Veteran hedge fund manager and American investor Ray Dalio is warning about the implications of climbing prices in consumer goods.
In a new interview on Yahoo Finance, Dalio explains why he is significantly concerned about high inflation.
“I’m significantly concerned about it because the amount of money and credit that has to be produced and is budgeted is a large increase and yet if it is not spent, it produces its own problems.
The markets have a sensitivity to that.”
Dalio’s comment comes after the Labor Department’s Consumer Price Index rose by 6.8% in November, the fastest in 39 years. In a LinkedIn post, he says that high inflation can be particularly devastating for those whose money is in fiat.
“Some people make the mistake of thinking that they are getting richer because they are seeing their assets go up in price without seeing how their buying power is being eroded.
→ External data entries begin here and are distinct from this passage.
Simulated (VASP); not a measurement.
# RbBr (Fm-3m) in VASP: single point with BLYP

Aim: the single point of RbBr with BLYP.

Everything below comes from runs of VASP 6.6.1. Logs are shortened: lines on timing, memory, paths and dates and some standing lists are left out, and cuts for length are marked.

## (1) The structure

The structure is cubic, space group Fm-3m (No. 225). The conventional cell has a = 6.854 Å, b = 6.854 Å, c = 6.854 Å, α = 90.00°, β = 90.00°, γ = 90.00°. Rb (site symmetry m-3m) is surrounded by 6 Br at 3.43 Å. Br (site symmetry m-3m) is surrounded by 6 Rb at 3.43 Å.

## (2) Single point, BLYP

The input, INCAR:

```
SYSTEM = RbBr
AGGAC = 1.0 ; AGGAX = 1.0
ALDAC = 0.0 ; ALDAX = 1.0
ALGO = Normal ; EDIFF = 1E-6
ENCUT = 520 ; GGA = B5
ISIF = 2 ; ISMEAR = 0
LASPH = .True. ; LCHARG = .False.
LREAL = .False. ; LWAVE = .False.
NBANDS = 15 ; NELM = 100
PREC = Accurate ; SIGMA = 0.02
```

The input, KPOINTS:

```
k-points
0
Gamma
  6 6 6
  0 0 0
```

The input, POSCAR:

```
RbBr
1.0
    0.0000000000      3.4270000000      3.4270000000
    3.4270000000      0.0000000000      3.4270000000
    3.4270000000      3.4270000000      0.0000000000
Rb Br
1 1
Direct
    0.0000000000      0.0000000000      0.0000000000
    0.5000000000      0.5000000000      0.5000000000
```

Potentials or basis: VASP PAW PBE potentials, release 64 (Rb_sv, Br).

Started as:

The ones most hurt are those who have their money in cash.”
The billionaire, who once told investors to stay away from Bitcoin (BTC) before changing his stance on the flagship cryptocurrency, warns about the US printing too much money without raising its productivity levels.
“Now, when we look from an investor’s point of view or an individual’s point of view, we have to remember that you can’t raise living standards by just creating money and credit, particularly if you don’t raise productivity more than that.
Over the long run, the wealth and buying power you have will be a function of how much you produce. That is because real wealth doesn’t last long and neither do inheritances.
That is why being continuously productive is so important.”
Based on his research on why nations succeed or fail, Dalio says that countries that print too much money typically do not fare well.
“When there’s a financial problem… and the coffers are empty, they print money. And when they print money… it devalues money.
With that, when you have a large gap of people at each other’s throats, then you create a risk of an internal conflict, the risk of some kind of civil war.”